We cannot schedule our next ‘disaster'. Nor can we predict where the next emergency is going to hit. We also do not know why accidents happen.

But accidents, emergencies, and disasters DO happen. The only things we can control are our reactions and responses to each situation.

The last several weeks have highlighted a plethora of disastrous events, leaving many asking if it could happen here in Lawndale. Although Lawndale could experience a disaster, community response and recovery will vary considerably from gulf coast and southern states' emergency management.

California practices ‘bottom up' emergency management, and the City of Lawndale is no exception. What this means is that a situation is taken care of at the lowest, easiest level. If a problem is bigger than City staff can handle, help is requested from our surrounding South Bay cities and from the County of Los Angeles. (We southern Californians are very good at helping each other out). If several South Bay cities are affected at the same time, the County of Los Angeles is empowered to look for help from other California counties. A truly awesome event, such as a wide spread earthquake on the San Andreas fault line would go beyond our southern cities and counties and involve the entire state of California and its resources to make sure that each local jurisdiction gets the help it needs to meet the challenges at the lowest possible level.

In California, we do not wait on outside (state or federal) help—we have our systems and resource organizations and materials in place just in case. State and federal assistance is used to supplement and fulfill shortfalls because, in a disaster in California, no one goes it alone: we're all in this together!

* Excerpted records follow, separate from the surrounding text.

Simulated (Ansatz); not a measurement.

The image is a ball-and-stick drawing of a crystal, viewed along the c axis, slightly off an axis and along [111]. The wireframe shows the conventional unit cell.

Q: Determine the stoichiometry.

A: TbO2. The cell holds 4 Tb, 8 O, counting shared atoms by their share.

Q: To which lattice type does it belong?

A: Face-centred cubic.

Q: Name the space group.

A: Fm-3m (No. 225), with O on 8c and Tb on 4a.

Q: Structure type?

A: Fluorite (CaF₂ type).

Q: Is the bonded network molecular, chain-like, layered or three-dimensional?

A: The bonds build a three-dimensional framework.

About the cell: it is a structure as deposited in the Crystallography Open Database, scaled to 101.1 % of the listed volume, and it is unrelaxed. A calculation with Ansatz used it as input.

This is why, over many years, Californians are continually being urged to prepare! Each individual and family should have enough food and water to cover their needs for a minimum of 72 hours. Of course, a week or two worth of supplies would be better; however, in most cases, we already have enough on hand to cover us for several days.

If everybody took a few minutes each week to review their emergency options, to put together emergency evacuation supplies and kits, to take basic emergency courses and practice first aid, cribbing and shoring, and got to know their neighbors, then emergency aid during a disaster would be immediate, coming from neighbor helping neighbor, with no one overlooked or forgotten.

In Lawndale, we are lucky that a hurricane like Katrina cannot happen here: our weather patterns are very different from the gulf coast. Our landscape is also such that massive flooding is not possible. The City has done a lot to improve the drainage systems and modernize our streets to reduce even minimal flooding from our rainy season. We are so far inland and have the type of shallow coastline that decreases the effects of a potential tsunami on our city.

As for ‘neighbor helping neighbor': Lawndale is a city of opportunities for community involvement and volunteers. Please contact the Municipal Services Department at (310) 973-3220 for more information.

Confucius said, “Any journey starts with the first step.” In Lawndale, preparedness starts with awareness.